The Van Ness Improvement Project will bring about San Francisco’s Bus Rapid Transit system, a globally proven solution to improve transit reliability and address traffic congestion. Features of Bus Rapid Transit on Van Ness will include dedicated center-running lanes, furnished boarding stations and installing proven safety enhancements for people walking, including sidewalk extensions, protected median refuges, high visibility crosswalks and audible countdown signals that make walking along the corridor a safer, more enjoyable experience.
“This project is essential to reshaping how San Franciscans get around the city efficiently," said San Francisco Municipal Transportation Agency (SFMTA) Director of Transportation Ed Reiskin. “Van Ness will benefit from better transit, strengthened infrastructure, and safer streets for all."
Aside from transportation upgrades, the Van Ness Improvement Project also includes replacing 1800s-era water and sewer lines beneath the street, installing new streetlights and sidewalk lighting, new landscaping and rain gardens, as well as repaving Van Ness Avenue.
“Since moving to the neighborhood in 2009, my neighbors and I have asked for a safer, more efficient Van Ness for people walking, driving or taking transit,” said Alex Wilson, chairman of the Van Ness Bus Rapid Transit Community Advisory Committee. “Today these demands are materializing. I’m excited to see my neighborhood revitalized and modernized through this project in a way that works for all of us.”
The three-year construction project is a result of collaboration between city agencies and will overhaul two miles of Van Ness Avenue between Mission and Lombard streets. The project began as a package of transportation improvements including the city’s first Bus Rapid Transit system. Along the corridor, these improvements are expected to reduce transit travel times by up to one-third and increase reliability and service for the 47, 49, 76X and 90 Muni routes that will use the Bus Rapid Transit system.
In recent years, the Van Ness Improvement Project has grown to include major infrastructure improvements for people who live, work and travel in the area.
San Francisco Public Works and the San Francisco Public Utilities Commission have partnered with the SFMTA to take advantage of the construction on Van Ness to make large-scale improvements to the area. While Public Works will plant hundreds of new trees and entirely repave the street, the Public Utilities Commission will replace and repair some of the oldest water and sewer infrastructure in San Francisco.
“As San Francisco grows, smart transportation is key to keeping our city moving,” said Public Works Director Mohammed Nuru. “The design elements in this project will make this high-travelled corridor safer and easier to navigate.”

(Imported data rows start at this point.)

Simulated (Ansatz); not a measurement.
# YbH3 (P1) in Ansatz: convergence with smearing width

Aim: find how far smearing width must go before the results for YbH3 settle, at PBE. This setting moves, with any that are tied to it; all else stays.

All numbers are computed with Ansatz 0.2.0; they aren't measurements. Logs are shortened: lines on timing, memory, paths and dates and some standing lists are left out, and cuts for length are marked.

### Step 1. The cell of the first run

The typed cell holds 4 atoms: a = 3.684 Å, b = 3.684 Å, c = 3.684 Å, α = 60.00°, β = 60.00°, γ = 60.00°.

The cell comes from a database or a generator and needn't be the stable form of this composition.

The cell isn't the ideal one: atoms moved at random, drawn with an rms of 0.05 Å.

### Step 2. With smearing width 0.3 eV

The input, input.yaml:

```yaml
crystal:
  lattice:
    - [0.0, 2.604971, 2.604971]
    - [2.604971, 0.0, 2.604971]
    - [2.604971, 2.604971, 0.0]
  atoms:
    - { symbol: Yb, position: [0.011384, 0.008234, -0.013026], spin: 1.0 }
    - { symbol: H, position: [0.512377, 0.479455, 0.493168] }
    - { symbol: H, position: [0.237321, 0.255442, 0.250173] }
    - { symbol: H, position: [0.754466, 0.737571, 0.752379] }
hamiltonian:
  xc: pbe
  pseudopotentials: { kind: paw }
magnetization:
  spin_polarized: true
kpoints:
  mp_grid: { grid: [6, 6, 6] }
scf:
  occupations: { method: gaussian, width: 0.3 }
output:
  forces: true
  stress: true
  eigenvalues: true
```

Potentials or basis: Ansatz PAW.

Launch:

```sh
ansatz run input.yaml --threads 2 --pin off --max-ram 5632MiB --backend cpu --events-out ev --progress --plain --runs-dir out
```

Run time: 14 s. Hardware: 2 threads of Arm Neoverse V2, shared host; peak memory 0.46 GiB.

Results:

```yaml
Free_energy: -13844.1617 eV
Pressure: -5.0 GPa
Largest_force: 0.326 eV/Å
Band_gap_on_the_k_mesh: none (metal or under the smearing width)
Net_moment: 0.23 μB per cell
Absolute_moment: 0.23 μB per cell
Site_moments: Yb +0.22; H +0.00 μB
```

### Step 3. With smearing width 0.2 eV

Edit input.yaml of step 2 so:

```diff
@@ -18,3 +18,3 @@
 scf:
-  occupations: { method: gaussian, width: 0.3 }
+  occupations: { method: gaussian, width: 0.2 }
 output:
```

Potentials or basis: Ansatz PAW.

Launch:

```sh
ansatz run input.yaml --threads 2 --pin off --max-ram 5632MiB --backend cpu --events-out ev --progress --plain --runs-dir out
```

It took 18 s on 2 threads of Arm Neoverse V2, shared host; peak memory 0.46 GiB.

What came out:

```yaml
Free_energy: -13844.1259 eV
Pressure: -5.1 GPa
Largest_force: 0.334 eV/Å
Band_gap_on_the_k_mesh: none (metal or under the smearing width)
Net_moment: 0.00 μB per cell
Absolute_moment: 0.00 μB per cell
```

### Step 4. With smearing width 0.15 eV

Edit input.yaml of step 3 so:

The existing water and sewer networks beneath Van Ness are more than 100 years old and near the end of their lifecycles. Failures of these networks can lead to extended service interruptions and cause sinkholes in the roadway. The new networks will improve reliability and reduce their vulnerability to damage from earthquakes, minimizing potential service outages.
Other elements of the project include proven safety features like high-visibility crosswalks and countdown signals for people walking at each intersection along with new sidewalk lighting along the street. Van Ness Avenue is part of San Francisco’s high injury network, the 12-percent of city streets where 70-percent of collisions resulting in serious injury or death occur. These features aim to reduce that statistic and make traveling the corridor a safer, more enjoyable experience.
“Kudos to the SFMTA and our partners at the Federal Transit Administration (FTA) and Caltrans on this exciting ground-breaking milestone. The Van Ness Improvement Project is a premier example of the robust federal, state and local partnerships that we need to forge across our nation, to cost-effectively fix our streets, advance Vision Zero and improve transit,” said Tilly Chang, Executive Director of the San Francisco County Transportation Authority.
Of the total $316 million budgeted for the project, approximately $45 million of the funds come from the FTA’s Capital Investment Grant program and $30 million come from the Bus and Bus Facilities program. These grants will help the project deliver more reliable service and shorter travel times for transit riders once construction is complete in 2019. The remaining cost of the project is being covered by state and local sources like San Francisco Proposition K funds, State Highway Operation and Protection Program, Public Utilities Commission Local Funds and SFMTA Revenue Bonds.